Fundamentals - SIMO will gain share in 2025 in PC SSDs (2/3rds of SIMO sales). They are for the first time gaining traction in high end notebooks, and expect to have 60% share or more (!!) when their new gen5 controller chip enters mass market in the high end. Previously SIMO has never sold into high end notebooks, so this is all sales growth for them.

SIMO has a new enterprise controller chip that will grow perhaps for years and years, also a new area for SIMO (usually they're in the high volume low end of the client device market). They've got two signed customers (a NAND maker and hyperscaler customer (Ali Babba??)) which enter production now, and they expect to sign two additional customers in the current quarter. These enterprise customers give chip design wins, ramp slowly, and then (if the product is successful) grow for years and years and years.

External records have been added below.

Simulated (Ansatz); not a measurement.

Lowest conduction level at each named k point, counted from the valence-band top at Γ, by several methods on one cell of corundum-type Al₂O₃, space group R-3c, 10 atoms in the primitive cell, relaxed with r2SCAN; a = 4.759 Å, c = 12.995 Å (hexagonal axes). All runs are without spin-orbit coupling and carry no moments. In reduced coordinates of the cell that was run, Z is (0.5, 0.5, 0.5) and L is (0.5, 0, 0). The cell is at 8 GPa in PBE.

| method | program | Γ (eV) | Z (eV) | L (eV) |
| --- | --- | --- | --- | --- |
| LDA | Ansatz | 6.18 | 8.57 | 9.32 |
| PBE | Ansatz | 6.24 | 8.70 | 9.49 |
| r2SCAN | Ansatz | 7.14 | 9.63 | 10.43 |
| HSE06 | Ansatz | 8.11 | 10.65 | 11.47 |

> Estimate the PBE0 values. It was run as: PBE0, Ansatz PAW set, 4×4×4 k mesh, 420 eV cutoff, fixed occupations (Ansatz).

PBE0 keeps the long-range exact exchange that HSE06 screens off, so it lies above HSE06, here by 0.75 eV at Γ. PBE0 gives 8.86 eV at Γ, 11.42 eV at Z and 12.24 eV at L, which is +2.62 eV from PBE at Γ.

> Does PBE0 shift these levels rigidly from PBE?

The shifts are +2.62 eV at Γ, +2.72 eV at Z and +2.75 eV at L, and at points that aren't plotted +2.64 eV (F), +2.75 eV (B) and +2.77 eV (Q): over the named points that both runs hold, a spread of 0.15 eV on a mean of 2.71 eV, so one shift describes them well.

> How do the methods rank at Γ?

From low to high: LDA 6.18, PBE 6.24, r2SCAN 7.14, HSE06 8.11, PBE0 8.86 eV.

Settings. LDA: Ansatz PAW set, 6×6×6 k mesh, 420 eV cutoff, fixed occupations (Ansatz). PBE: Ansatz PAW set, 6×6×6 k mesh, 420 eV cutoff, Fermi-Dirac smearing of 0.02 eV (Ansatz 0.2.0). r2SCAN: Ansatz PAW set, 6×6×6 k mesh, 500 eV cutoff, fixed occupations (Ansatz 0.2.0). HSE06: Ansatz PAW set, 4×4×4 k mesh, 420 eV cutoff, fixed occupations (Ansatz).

The high end notebook market and enterprise controller market have gross margins higher than SIMO's corporate average, so as these high end sales grow we should see either margin profile improvements (if SIMO just accepts the higher margin sales and runs the rest of the business normally), or sales growth improvements as SIMO offsets the higher margin new products with price reductions (and resulting volume growth) in legacy products. Hopefully the margin profile of the entire company just heads higher.

So in 2025 SIMO should again show market share gains in flash controllers, improvements in the operating model, and (perhaps) again catch the "AI Buzz" as the enterprise controller chips and high end notebook PC controller chips are both sort of targetted at AI applications. If SIMO hit $85 with slowing growth on the horizon, in 2025 it should probably exceed $85 as 2024 was a "spend on R&D and develop new chips" year, and going forward it's more like "flatten spending, and enjoy the sales growth of the new chips".

The positive on SIMO is that the legacy products (low end high volume PC and cell phone controller chips) don't go away. Cell phones and PCs don't grow units much, but they also don't shrink units. So while SIMO's new products (high end notebook chips, enterprise controller chips, auto chips) give revenue growth, the legacy products don't decline much. There's minimal risk of share loss in the low end as far as I know, so the legacy stuff provides the cash cow for investing in these new chips.

Also SIMO has two big potential cash generation events in the next 12 months. First there is an ongoing Singapore Arbitration case against MXL for breaking an agree merger deal, and that settlment should give SIMO anywhere between $200m and $1 billion cash depending on how the Sing Arb court calculates "damages" from the deal break, and also SIMO has been for 2-3 years building a new office building at a cost of about $125m. When it completes, SIMO plans to sell the occupied building to an investment firm, and lease it back from them. That sales and lease back should produce at least the cost of the land and building (about $125m). When both of these events complete, it's easy to see SIMO having as much as $750m cash (~$23/share) on it's balance sheet and no debt. They'll either buy back stock, increase the dividend, sell the company to a debt laden big semi stock (that needs the cash), or, actually, I don't know what they'll do, but it's a nice problem to have.

Near term - Q1 2025 sales may be flattish or slightly down compared to Q4 2024 sales, but there is a new PC processor launch scheduled for April 2025 which should benefit SIMO's sales strongly from then on. So......sales growth will resume fairly soon (less than six months) and when that happens I think SIMO is $75 pretty quickly. After that, it depends on how long the positive newsflow continues until something gets in the way (something always does).

But I think buying SIMO below $60 is a no brainer for a 12 month hold. $75 is an easy price target, and if SIMO maintains just a bit of "AI buzz" $90 is not out of the question.